Thursday, September 22, 2011

"Frankly, my dear, I don't give a [expletive]."


The Washington D.C. City Council should be rated R for language (and perhaps in the near future for violence). In a public meeting the other night, Councilperson Phil Mendelson (D-At Large) proposed a tax increase for the district’s wealthiest residents. Councilperson David A. Catania (I-At Large) described the proposal as hypocritical, pointing out that at least two council members had failed to pay their taxes on time. Mendelson said that he didn’t think it was appropriate to bring other members’ personal behavior into the debate, but Catania cut him off by reminding Mendelson that “I don’t give a shit what you think.” Chair Kwame R. Brown (D) tried to bring order, but member Jack Evans (D-Ward 2), an opponent of the tax increase, pointed out that Mendelson’s objection to Catania was “bullshit.” For the next two hours, Brown attempted in vain to bring order to a council that Evans would afterward describe as “the worst council I’ve ever served on in my 20 years on the council.”

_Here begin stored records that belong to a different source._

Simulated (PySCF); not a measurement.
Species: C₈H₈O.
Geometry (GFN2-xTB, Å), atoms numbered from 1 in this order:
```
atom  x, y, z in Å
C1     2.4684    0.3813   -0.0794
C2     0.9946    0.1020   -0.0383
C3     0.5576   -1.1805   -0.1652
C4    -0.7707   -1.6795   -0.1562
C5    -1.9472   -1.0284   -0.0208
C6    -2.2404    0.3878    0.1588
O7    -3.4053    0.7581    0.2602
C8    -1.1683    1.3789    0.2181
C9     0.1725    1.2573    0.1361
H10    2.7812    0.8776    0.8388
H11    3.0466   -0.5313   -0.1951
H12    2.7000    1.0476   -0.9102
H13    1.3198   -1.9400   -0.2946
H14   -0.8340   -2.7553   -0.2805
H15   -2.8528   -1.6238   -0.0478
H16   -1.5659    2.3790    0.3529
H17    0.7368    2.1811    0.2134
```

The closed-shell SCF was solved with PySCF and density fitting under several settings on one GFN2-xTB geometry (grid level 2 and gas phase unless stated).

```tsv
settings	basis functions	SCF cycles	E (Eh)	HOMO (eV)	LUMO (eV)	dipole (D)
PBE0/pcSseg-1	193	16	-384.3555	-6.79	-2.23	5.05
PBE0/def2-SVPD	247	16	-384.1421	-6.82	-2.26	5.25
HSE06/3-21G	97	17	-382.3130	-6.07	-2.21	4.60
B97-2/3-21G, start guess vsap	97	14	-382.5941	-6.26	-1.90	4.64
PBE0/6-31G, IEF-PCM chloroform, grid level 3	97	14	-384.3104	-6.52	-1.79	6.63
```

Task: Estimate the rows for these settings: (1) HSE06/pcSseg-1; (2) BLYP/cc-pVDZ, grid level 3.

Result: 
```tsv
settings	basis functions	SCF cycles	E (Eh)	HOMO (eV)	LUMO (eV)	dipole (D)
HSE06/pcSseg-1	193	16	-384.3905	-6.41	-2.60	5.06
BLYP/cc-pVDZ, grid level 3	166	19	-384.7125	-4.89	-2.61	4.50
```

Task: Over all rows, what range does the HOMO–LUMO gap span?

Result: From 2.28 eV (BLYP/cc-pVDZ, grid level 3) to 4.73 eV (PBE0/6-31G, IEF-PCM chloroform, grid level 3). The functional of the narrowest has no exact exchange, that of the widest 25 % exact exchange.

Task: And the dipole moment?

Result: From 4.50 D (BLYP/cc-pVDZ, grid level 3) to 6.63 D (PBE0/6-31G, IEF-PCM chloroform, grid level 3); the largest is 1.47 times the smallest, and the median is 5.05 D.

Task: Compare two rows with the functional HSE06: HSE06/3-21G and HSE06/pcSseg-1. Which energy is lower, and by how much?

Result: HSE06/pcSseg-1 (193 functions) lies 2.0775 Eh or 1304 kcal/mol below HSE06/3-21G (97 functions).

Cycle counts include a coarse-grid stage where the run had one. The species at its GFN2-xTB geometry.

I can’t say I’m surprised at the use of this language in a D.C. council meeting. I’m surprised it doesn’t happen more often and in many other public meetings across the country. It pretty much sums up our current state of political dialogue in this country. What does surprise me is that the quotes above appeared as is in an article in The Washington Post the next day. Only a few years ago, Catania’s snipe would have been printed as “I don’t give a [expletive] what you think,” leaving it to the reader to figure out what might have been said. More naïve readers might assume a Rhett Butler interpretation: “I don’t give a damn what you think.” On the other end, some readers might assume a more Dick Cheney locution: “I don’t give a fuck what you think.” (Vice President Dick Cheney told Senator Patrick Leahy to “Go fuck yourself” on the Senate floor a few years, an imperative that didn’t appear in print in most all national papers or on tape on any network or cable channel.) The problem with [expletives] is that they dilute or distort what was actually said, they blur the truth that journalism professes to report. It’s like describing a silver 2011 BMW as “I own a [year] [car] that is [color].” It might convey some vague sense, but there isn’t anything of substance, of matter. We deserve to know how our politicians (and other public figures) behave and speak in public. Euphemism has no place in journalism. And I’m pleased to see The Washington Post moving away from it.